On the night of Saturday, July 10, 2010, ESA’s Rosetta spacecraft passed by the 80-plus-mile-wide asteroid Lutetia at a distance of less than 2000 miles, and retured a series of wonderfully detailed images of this intriguing little member of our solar system. The image above, cropped and rotated 90º, shows Lutetia’s cratered surface, covered with grooves and strewn with boulders.
Asteroids are particularly interesting to astronomers because they are, in many cases, time capsules left over from the early formation of the solar system. Mineral-rich worlds that never coalesced enough to form another planet, they are now isolated islands in time, circling the sun in the vast distances between the orbits of Mars and Jupiter. Researchers will pore through the data returned by Rosetta this weekend and try to learn more about the composition of Lutetia, and whether it contains large amounts of metals – like iron – or is instead made of primitive carbon compounds. Either way, we will gain that much more insight into the fascinating family of worlds that share our journey through the universe.

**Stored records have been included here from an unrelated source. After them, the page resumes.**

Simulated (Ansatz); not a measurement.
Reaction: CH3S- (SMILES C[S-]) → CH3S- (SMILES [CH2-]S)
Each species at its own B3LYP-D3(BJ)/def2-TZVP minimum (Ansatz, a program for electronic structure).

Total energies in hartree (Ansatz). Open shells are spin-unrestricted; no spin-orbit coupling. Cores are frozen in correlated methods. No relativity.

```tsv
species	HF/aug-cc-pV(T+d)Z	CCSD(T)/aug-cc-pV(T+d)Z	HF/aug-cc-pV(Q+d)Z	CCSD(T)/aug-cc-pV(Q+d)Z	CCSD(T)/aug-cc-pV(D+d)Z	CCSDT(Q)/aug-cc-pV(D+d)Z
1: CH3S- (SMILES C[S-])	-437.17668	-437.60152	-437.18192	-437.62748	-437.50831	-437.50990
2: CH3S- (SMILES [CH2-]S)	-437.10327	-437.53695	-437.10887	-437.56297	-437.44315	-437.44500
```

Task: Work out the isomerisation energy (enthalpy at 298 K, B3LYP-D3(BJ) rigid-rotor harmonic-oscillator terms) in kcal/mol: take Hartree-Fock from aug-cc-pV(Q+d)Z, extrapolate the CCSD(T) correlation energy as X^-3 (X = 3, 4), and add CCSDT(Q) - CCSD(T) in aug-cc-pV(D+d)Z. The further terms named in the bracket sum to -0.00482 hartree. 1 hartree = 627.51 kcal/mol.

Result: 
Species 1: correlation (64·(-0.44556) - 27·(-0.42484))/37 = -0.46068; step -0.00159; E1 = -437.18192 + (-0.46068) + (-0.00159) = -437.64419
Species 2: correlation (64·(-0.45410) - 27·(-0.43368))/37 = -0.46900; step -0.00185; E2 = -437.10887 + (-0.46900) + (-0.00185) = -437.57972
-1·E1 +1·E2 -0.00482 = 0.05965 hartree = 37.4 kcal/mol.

Image credit: ESA 2010 MPS for OSIRIS Team MPS/UPD/LAM/IAA/RSSD/INTA/UPM/DASP/IDA
PS: Be sure to check out this very cool image taken by the narrow-angle camera showing Lutetia with Saturn visible in the background!
The International Rosetta Mission was approved in November 1993 by ESA’s Science Programme Committee as the Planetary Cornerstone Mission in ESA’s long-term space science programme. The mission goal was initially set for a rendezvous with comet 46 P/Wirtanen. After postponement of the initial launch a new target was set: Comet 67 P/Churyumov- Gerasimenko. On its 10 year journey to the comet, the spacecraft will pass by two asteroids: 2867 Steins (in 2008) and 21 Lutetia (in 2010).